Summary

Open source models are powerful tools for data scientists, but they also come with risks. If your team downloads models from sources like Hugging Face without security checks, you could introduce security threats into your organization. You can eliminate this risk by introducing a process that scans models for vulnerabilities before they enter your organization and are utilized by data scientists. You can ensure that only safe models are used by leveraging HiddenLayer’s Model Scanner combined with your CI/CD platform. In this blog, we’ll walk you through how to set up a system where data scientists request models, security checks run automatically, and approved models are stored in a safe location like cloud storage, a model registry, or Databricks Unity Catalog.

Introduction

Data Scientists download open source AI models from open repositories like Hugging Face or Kaggle every day. As of today security scans are rudimentary and are limited to specific model types and as a result, proper security checks are not taking place. If the model contains malicious code, it could expose sensitive company data, cause system failures, or create security vulnerabilities.

Organizations need a way to ensure that the models they use are safe before deploying them. However, blocking access to open source models isn’t the answer—after all, these models provide huge benefits. Instead, companies should establish a secure process that allows data scientists to use open source models while protecting the organization from hidden threats.

In this blog, we’ll explore how you can implement a secure model approval workflow using HiddenLayer’s Model Scanner and GitHub Actions. This approach enables data scientists to request models through a simple GitHub form, have them automatically scanned for threats, and—if they pass—store them in a trusted location.

The Risk of Downloading Open Source Models

Downloading models directly from public repositories like Hugging Face might seem harmless, but it can introduce serious security risks:

  • Malicious Code Injection: Some models may contain hidden backdoors or harmful scripts that execute when loaded.
  • Unauthorized Data Access: A compromised model could expose your company’s sensitive data or leak information.
  • System Instability: Poorly built or tampered models might crash systems, leading to downtime and productivity loss.
  • Compliance Violations: Using unverified models could put your company at risk of breaking security and privacy regulations.

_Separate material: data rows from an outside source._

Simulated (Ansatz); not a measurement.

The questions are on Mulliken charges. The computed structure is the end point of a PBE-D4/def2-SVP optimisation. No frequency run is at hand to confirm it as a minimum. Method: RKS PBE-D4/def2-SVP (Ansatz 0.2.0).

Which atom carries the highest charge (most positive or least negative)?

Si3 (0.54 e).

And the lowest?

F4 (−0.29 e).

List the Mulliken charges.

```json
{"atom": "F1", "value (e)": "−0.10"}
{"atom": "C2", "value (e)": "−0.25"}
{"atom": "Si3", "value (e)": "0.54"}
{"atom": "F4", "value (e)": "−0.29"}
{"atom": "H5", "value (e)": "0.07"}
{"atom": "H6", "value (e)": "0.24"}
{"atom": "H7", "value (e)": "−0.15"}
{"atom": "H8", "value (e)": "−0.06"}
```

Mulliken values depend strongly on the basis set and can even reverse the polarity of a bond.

To prevent these issues, organizations need a structured way to approve and distribute open source models safely.

A Secure Process for Open Source Models

The key to safely using open source models is implementing a secure workflow. Here’s how you can do it:

  1. Model Request Form in GitHub

Instead of allowing direct downloads, require data scientists to request models through a GitHub form. This ensures that every model is reviewed before use.

This can be mandated by globally blocking API access to HuggingFace.

  1. Automated Security Scan with HiddenLayer Model Scanner

Once a request is submitted, a CI/CD pipeline (using GitHub Actions) automatically scans the model using HiddenLayer’s open source Model Scanner. This tool checks for malicious code, security vulnerabilities, and compliance issues.

  1. Secure Storage for Approved Models

If a model passes the security scan, it is pushed to a trusted location, such as: 

  • Cloud storage (AWS S3, Google Cloud Storage, etc.) 
  • A model registry (MLflow, Databricks Unity Catalog, etc.) 
  • A secure internal repository Now, data scientists can safely access and use only the approved models.

Benefits of This Process

Implementing this structured model approval process offers several advantages:

  • Leverages Existing MLOps & GitOps Infrastructure: The workflow integrates seamlessly with existing CI/CD pipelines and security controls, reducing operational overhead.
  • Single Entry Point for Open Source Models: This system ensures that all open source models entering the organization go through a centralized and tightly controlled approval process.
  • Automated Security Checks: HiddenLayer’s Model Scanner automatically scans every model request, ensuring that no unverified models make their way into production.
  • Compliance and Governance: The process ensures adherence to regulatory requirements by providing a documented trail of all approved and rejected models.
  • Improved Collaboration: Data scientists can access secure, organization-approved models without delays while security teams maintain full visibility and control.

Implementing the Secure Model Workflow

Here’s a step-by-step process of how you can set up this workflow:

  1. Create a GitHub Form: Data scientists submit requests for open source models through this form.
  2. Trigger a CI/CD Pipeline: The form submission kicks off an automated workflow using GitHub Actions.
  3. Scan the Model with HiddenLayer: The HiddenLayer Model Scanner runs security checks on the requested model.
  4. Store or Reject the Model:
  • If safe, the model is pushed to a secure storage location.
  • If unsafe, the request is flagged for review and triage.
  1. Access Approved Models: Data scientists can retrieve and use models from a secure storage location.

Figure 1 – Secure Model Workflow

Conclusion

Open source models have moved the needle for AI development, but they come with risks that organizations can’t ignore. By implementing a single point of access into your organization for models that are scanned by HiddenLayer, you can allow data scientists to use these models safely. This process ensures that only verified, threat-free models make their way into your systems, protecting your organization from potential harm.

By taking this proactive approach, you create a balance between innovation and security, allowing your Data Scientists to work with open source models, while keeping your organization safe.